The Markets in Financial Instruments Directive (MiFID) II - along with the Markets in Financial Investments Regulation (MiFIR) – came into force on 3 January 2018. Any firms and individuals buying or selling ‘financial instruments’ must comply.

Here’s a summary of the changes we’ve made to be compliant with MiFID II. 

What is the Markets in Financial Instruments Directive (MiFID) II?

MiFID was introduced in the UK in 2007 to facilitate cross-border investments and introduce common consumer protection within the European Union (EU). It’s responsible for setting a framework of EU legislation for:

  • investment intermediaries that provide services to clients around listed securities (for example, shares, investment trusts, exchange traded funds (ETFs)), bonds and units in collective investment schemes – collectively known as financial instruments, and
  • the organised trading of financial instruments.

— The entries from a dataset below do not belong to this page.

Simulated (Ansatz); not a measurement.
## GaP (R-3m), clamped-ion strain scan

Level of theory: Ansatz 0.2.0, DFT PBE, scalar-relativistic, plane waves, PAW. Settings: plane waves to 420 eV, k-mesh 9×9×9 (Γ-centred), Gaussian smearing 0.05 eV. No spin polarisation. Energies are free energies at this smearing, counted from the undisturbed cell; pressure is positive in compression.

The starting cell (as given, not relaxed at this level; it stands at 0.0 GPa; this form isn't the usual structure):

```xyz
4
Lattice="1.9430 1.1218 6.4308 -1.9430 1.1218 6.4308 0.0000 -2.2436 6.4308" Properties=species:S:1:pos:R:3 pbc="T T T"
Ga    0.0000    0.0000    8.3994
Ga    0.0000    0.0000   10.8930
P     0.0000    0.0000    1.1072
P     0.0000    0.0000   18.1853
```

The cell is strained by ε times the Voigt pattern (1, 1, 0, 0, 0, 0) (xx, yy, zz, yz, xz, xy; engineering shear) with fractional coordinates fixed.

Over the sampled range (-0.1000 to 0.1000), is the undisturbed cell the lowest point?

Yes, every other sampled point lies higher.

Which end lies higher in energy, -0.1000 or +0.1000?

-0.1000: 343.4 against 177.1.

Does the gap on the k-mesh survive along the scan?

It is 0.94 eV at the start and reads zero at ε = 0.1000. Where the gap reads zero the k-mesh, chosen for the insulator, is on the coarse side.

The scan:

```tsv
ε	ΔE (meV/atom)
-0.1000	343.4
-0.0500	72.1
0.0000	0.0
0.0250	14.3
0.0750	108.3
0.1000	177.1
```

It affects firms directly involved in securities trading and investment management. It also affects firms distributing products such as ISAs, general investment accounts (GIA) and self-invested personal pensions (SIPPs), which allow investment into shares, investment trusts, bonds and UCITs.

MiFID II’s provisions for investor protection will directly affect advisory firms and intermediaries who advise clients, or enable clients to transact in listed securities.

Why not have a look at 'Our approach to MiFID II' for more information. 

You can read the FCA consultation papers, policy statements and user guides at www.fca.org.uk/markets/mifid-ii

Our approach to MiFID II

There are several key areas that impact Aegon and how we work with you and your responsibilities as financial advisers. We’ve been working with advisers, discretionary fund managers (DFMs) and fund managers over 2017 to ensure we were ready for the new regulations which came into force on 3 January 2018. 

Best execution

Best execution is an important part of MiFID II. The obligation to achieve best execution is in Article 27 of MiFID II, which states that an investment firm must take all sufficient steps to obtain the best possible result for its client when executing a client order.

We’ve produced a new Order execution policy summary and updated our full Order execution policy in line with the MiFID II regulations. You can find them in our document library

Legal Entity Identifiers (LEIs) and Natural Persons Unique Identifier

From 3 January we won’t be able to process any trades for equities, investments trusts or ETFs unless we have certain unique identifiers. These identifiers apply for the buyer/seller and the person who makes the investment decision on an investment transaction.

Please note that although European Securities Markets Authority (ESMA) has delayed this requirement by 6 months, we’ll still require the LEI.

If you transact with us on a discretionary mandate on behalf of your clients on these listed securities, we’ll have written to you to ask for your LEI. This could be your firm, branch, or network adviser’s LEI.

We’ll have also written to you to provide details of your clients who buy and sell these listed securities. This will be their Natural Persons Unique Identifier (NPUI) which will involve capturing their nationality (including both where dual nationality exists) and the country of nationalities additional unique identifier such as their National Insurance number, passport number or their LEI if they aren’t a private individual. 

Further details on LEI’s can be found at www.fca.org.uk/markets/mifid-ii/legal-entity-identifier-lei-update and in the FCA's Legal Identify Identifier: what you need to do leaflet.

As we already carry out transaction reporting to the Financial Conduct Authority, this won’t change. We’ll still continue to do this.  

Product governance and target market

The funds you make available to your customers are changing in two ways. Firstly through a requirement to define a ‘target market’ and secondly through the identification of ‘complex investments’.

What is a target market?

Under MiFID II there will be a common view of what target market means for fund managers, but in essence it’s a description of the types of people and their characteristics who are targeted for each financial instrument.  Distributors will also need to define their target market. 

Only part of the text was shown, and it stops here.